Paul Sakuma, Associated Press

Scoggins: Time for Vikings defense to dig in

  • Article by: CHIP SCOGGINS
  • Star Tribune
  • August 13, 2012 - 10:30 PM

MANKATO - The No. 1 rule for any NFL preseason game is never, under any circumstances, overreact and make sweeping generalizations about what happens, good or bad.

With that in mind, here is one man's reasoned reaction to the Vikings' 17-6 loss to the San Francisco 49ers on Friday night:

WHERE ON EARTH WAS THEIR STINKIN' RUN DEFENSE?!

"We'll be fine," defensive coordinator Alan Williams declared Monday.

Feel better? For a while, their performance sure looked and felt like 2011 all over again. Except this time they couldn't stop the run instead of the pass.

The 49ers rushed for 260 yards, including 198 in the first half. The Vikings missed assignments, took poor angles and basically made a mess of their preseason debut. Williams, however, didn't sound overly alarmed as he dissected it.

"Saw a few misfits [in assignment], a few bad angles to the football," he said, "but I also saw some good things."

Veterans Jared Allen, Kevin Williams and Antoine Winfield got the night off, so that had an obvious effect. Nose tackle Letroy Guion suffered a minor knee injury on the first series, and key starters played minimally. Preseason openers are always an adventure into the unknown, but the Vikings did nothing to alleviate concerns about their ability to stop an opposing offense.

"You don't like it if you give up 260 yards rushing no matter if it's a practice, [preseason] or real game," Allen said. "From that standpoint, it was disappointing."

Allen insisted the mistakes are all "fixable." The Vikings certainly hope so. Their failures in the secondary last season resulted in unsightly ineptitude in pass coverage, but their run defense revealed warts as well.

The Vikings finished 11th in the NFL in rushing defense last season, allowing an average of 107 yards per game. That was their highest average -- and first time they finished outside the top 10 in that category -- since 2005.

The pass defense should be markedly improved this season -- it can't be any worse, right? The return of Winfield and Chris Cook at cornerback and the arrival of rookie safety Harrison Smith upgrade that area.

The front seven is a different story, particularly the teeth of the defense. Just like in baseball, football teams want to be strong up the middle, and the Vikings alignment consists largely of unproven talent in Guion, middle linebacker Jasper Brinkley and a group of young safeties.

Guion has started only three games in four seasons. Brinkley spent last season on injured reserve. In their first preseason action, Guion injured his knee and Brinkley looked tentative and rusty. Again, Williams tried to spin it as a positive.

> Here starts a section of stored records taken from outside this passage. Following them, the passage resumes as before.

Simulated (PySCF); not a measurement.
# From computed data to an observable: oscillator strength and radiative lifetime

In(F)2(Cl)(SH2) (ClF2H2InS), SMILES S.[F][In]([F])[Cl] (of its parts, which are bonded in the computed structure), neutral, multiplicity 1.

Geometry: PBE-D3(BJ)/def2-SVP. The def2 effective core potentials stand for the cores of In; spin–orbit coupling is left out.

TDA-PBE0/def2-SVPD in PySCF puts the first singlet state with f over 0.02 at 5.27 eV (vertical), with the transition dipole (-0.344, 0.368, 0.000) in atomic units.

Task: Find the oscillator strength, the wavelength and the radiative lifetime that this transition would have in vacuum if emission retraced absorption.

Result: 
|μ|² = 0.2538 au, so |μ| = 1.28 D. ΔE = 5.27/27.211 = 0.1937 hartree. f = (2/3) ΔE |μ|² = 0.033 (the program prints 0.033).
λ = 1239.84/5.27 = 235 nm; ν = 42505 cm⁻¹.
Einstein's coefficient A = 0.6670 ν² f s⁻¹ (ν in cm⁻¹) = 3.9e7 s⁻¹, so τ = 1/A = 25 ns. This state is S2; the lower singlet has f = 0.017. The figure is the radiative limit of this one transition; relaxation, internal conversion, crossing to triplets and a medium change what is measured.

"They are coming along, just need more reps," he said. "It has been a little bit since Brinkley has been on the field full speed. Actually the way he played and the way they were up the middle, I felt encouraged about what we have."

Brinkley is a thumper. He loves to hit. No one questions his ability to play physical, but he was handed a starting job at a critical position after being sidelined for an entire season because of a hip injury.

"With any guy that's been out for a year there's going to be some rust," Williams said. "He's knocking it off and coming along just like we thought he would. We're pleased with Jasper."

The NFL has evolved into a passing league, so maybe run defense isn't as important as it once was. But a defense still needs to be able to hold its ground when the situation calls for it. The Vikings lived for those moments a few years ago.

It was always entertaining watching an offense try to run the ball on Pat Williams, Kevin Williams, E.J. Henderson and the rest of that crew. Those Vikings defenses were susceptible through the air, but they hardly budged against the run.

Their creed became a "blade of grass." Give them a blade of grass and they would defend it. They succeeded most times, which usually caused Big Pat to spout off like a pro wrestler in his own unique and colorful way.

No doubt he'd have some choice words for the defense after Friday's effort. What we don't know yet is whether that was merely a bad first outing minus a few key starters in a preseason game, or a sign of things to come.